Somalia’s Al Qaeda-linked rebel group, Al-Shabab, claimed responsibility for the Saturday attack in which they used grenades and assault rifles and specifically targeted non-Muslims. The rebels said the attack was retribution for Kenyan forces’ 2011 push into Somalia and threatened more attacks.
“Most” of the hostages who have been holed up at an upscale shopping mall in Kenya’s capital after it was attacked by members of an Al Qaeda-linked Somali militant group on Saturday have been freed, Kenya’s military says.
Kenya’s armed forces launched a “major” assault on the militants on Sunday night — about 30 hours after the Islamists stormed the Nairobi mall in an attack that left at least 68 dead and 175 injured. At around midnight local time, Kenya’s Defence Forces said it had rescued most hostages and had taken control of most of the mall, but declined to give numbers. Officials said four Kenyan military personnel were wounded in the operation.

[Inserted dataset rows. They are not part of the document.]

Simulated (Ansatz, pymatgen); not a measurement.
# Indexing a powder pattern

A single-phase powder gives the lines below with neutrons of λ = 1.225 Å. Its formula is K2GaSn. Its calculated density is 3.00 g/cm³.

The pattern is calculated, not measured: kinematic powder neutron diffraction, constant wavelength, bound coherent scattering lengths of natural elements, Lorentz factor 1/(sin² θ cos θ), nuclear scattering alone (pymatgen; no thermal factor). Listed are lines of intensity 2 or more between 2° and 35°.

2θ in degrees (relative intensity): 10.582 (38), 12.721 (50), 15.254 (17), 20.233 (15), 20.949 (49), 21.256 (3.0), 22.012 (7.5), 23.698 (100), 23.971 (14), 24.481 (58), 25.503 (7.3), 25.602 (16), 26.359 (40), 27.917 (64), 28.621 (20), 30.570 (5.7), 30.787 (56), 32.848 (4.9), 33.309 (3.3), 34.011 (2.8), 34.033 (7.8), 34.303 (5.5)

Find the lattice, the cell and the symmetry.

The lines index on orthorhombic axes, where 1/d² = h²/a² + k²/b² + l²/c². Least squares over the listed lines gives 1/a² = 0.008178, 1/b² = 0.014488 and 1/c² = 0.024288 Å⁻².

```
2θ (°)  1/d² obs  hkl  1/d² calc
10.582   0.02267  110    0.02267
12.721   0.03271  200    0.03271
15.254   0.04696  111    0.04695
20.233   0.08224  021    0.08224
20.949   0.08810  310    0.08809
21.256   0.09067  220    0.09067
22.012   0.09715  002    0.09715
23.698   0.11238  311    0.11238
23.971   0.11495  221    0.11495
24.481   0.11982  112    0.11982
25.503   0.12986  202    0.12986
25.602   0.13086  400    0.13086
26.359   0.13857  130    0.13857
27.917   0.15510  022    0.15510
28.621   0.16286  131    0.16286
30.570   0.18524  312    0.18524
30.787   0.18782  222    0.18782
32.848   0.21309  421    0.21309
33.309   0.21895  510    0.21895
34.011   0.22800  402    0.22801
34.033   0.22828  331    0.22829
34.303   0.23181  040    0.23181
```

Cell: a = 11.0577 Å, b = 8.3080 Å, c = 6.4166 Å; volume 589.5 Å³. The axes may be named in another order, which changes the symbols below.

“This will end tonight,” Kenya’s Disaster Operation Center earlier said.
On Sunday evening, the FBI and the U.S. intelligence committee was “aggressively” investigating whether or not the militants involved in the attack included Americans, a federal law enforcement source told Fox News
New York Rep. Peter King, a member of the House Intelligence Committee, said on ABC’s “This Week” that al-Shabab is “one of the only Al Qaeda affiliates which actually has actively recruited here in the United States.”
He called the Saturday mall attack a “well coordinated, well planned massacre.”
The announcement of the Kenya military assault came after Associated Press reporters said they heard a large explosion at the mall, followed by silence.
The Kenyan military had remained in a tense standoff with Islamic extremists throughout Sunday, as exchanges of gunfire between both sides were heard inside the mall, Reuters reports.
Kenya’s president, Uhuru Kenyatta, said in a national address Sunday that security forces had managed to isolate the “criminals” in one place inside the building, according to Reuters. Two helicopters were seen flying over the mall.
Many of the rescued hostages — mostly adults — were suffering from dehydration, Col. Cyrus Oguna, a military spokesman, told The Associated Press
There are between 50 to 200 hostages and most of them were hiding in various places inside the mall, Fox News confirms. They are not being held by the hostage-takers. There are between 10 to 15 militants currently inside the mall, with at least one being female.
Some of the people in hiding managed to escape before the military assault, according to Kenyan media reports.
Cecile Ndwiga said she had been hiding under a car in the basement parking garage.
“I called my husband to ask the soldiers to come and rescue me. Because I couldn’t just walk out anyhow. The shootout was all over here — left, right– just gun shots,” she said.
Police said that 49 people had been reported missing, according to a statement released by Kenya’s Red Cross.
Kenyatta said in his address that the attackers “shall not get away with their despicable and beastly acts.”
“We will punish the masterminds swiftly and indeed very painfully,” he added.
The White House said Sunday that President Barack Obama called Kenyatta to tell him the United States supports his country’s effort to bring al-Shabab to justice.
As of Sunday evening local time, Kenya’s Red Cross said 68 people were killed in the violence.